Women in the Amsterdam carpet mills
By Bob Cudmore, Focus on History, Daily Gazette, 04-18-15

Modestly but eloquently, Sue Fraczek described her life as an Amsterdam mill girl, “When I went to work, I was scared to death. It was my first time in a carpet mill. It was hot. It was noisy.”

Fraczek was surprised to see herself as a young mill worker in a still picture prominently featured in “Historic Views of the Carpet City,” the WMHT-TV documentary on Amsterdam first shown in 2000.

Co-producer Steve Dunn chose the picture of the young woman at a yarn twisting machine to symbolize the documentary that he and I produced.

Dunn recalled, “The black and white content expressed the whole theme—industrial workers in a mill town. I loved the way the spindles receded in the picture, and I loved the bandanna and the period clothes the woman wore.”

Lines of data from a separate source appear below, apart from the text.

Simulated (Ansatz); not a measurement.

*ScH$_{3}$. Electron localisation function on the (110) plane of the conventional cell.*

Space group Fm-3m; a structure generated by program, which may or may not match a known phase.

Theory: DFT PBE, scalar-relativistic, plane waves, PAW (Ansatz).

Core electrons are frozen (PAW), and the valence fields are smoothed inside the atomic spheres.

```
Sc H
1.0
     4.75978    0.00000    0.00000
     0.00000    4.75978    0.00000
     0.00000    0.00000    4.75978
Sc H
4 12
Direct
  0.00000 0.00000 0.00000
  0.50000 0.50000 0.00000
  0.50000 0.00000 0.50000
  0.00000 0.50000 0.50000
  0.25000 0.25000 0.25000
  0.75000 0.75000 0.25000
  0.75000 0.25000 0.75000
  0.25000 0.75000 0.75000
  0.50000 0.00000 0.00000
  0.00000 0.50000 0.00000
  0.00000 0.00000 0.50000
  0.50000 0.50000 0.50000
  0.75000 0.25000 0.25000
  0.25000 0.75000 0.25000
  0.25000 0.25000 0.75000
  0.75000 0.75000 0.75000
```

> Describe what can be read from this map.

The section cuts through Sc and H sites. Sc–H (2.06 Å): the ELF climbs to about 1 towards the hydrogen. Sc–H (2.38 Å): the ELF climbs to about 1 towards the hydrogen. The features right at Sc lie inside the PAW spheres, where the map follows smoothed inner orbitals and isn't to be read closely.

Fraczek did not recall having the photo taken and didn’t know the photo existed until she saw it on television. The photo is one of two pictures of her in the collection of the Walter Elwood Museum in Amsterdam.

Dunn and I did not know the identity of the mill girl until several months after the documentary appeared. School teacher Gerry Brown stopped to talk with me at the Amsterdam Price Chopper and identified the mill girl as her godmother and aunt.

Sue Fraczek’s parents were Polish immigrants. Her dad worked at Mohawk Carpets in the city’s East End. Her mother, who died young, sometimes worked at Bigelow Sanford, the rug mills that bordered their Park Hill neighborhood.

Handling yarn and fabric became Fraczek’s trade as a teenager. She took a power machine course at Vrooman Avenue School in 1940 and worked at Novak’s shirt factory on Edson Street and the Amsterdam Coat Company in the city’s West End.

Toward the end of World War II she got her job running a twisting machine at Bigelow Sanford Building 54. The machine took three strands of woolen yarn and twisted the strands into stronger fibers that would be used in weaving carpets. The yarn left the twisting room on spools or bobbins.

Twisters or winders were paid on a piece work basis. Their pay was determined by the weight of the yarn-filled bobbins they produced. Fraczek recalled making $45 for 40 hours work, a lot less than the carpet weavers made. “They made good money,” Fraczek said.

Fraczek stayed at Bigelow Sanford until the company left Amsterdam in 1955. She then held a similar job at Mohawk/Mohasco Carpet for another six years.

She later found employment using a sewing machine at White Stag in the East End where underwear was made, and Mohawk Sportswear in the West End. She retired from mill work in 1989. Fraczek was not the only Amsterdam mill veteran who could say, “Almost every job I lost was because the company moved out.”

Outside of the mills, Fraczek led a full life. She never married but spent countless hours helping raise children in her large extended family. She was known for having a great eye for selecting excellent gifts for nieces and nephews. After leaving the mills she enjoyed peace and quiet and was a voracious reader, especially enjoying the classics.

Ann Peconie, executive director of the Elwood Museum, said you can learn a lot from the dress, jewelry and demeanor of women photographed in the mills.

Peconie said one of her favorite mill pictures shows a woman tending a machine, looking at the camera and sporting a bracelet and high heels, “I make jokes saying the woman seems to be saying she would rather be in another place at another time.”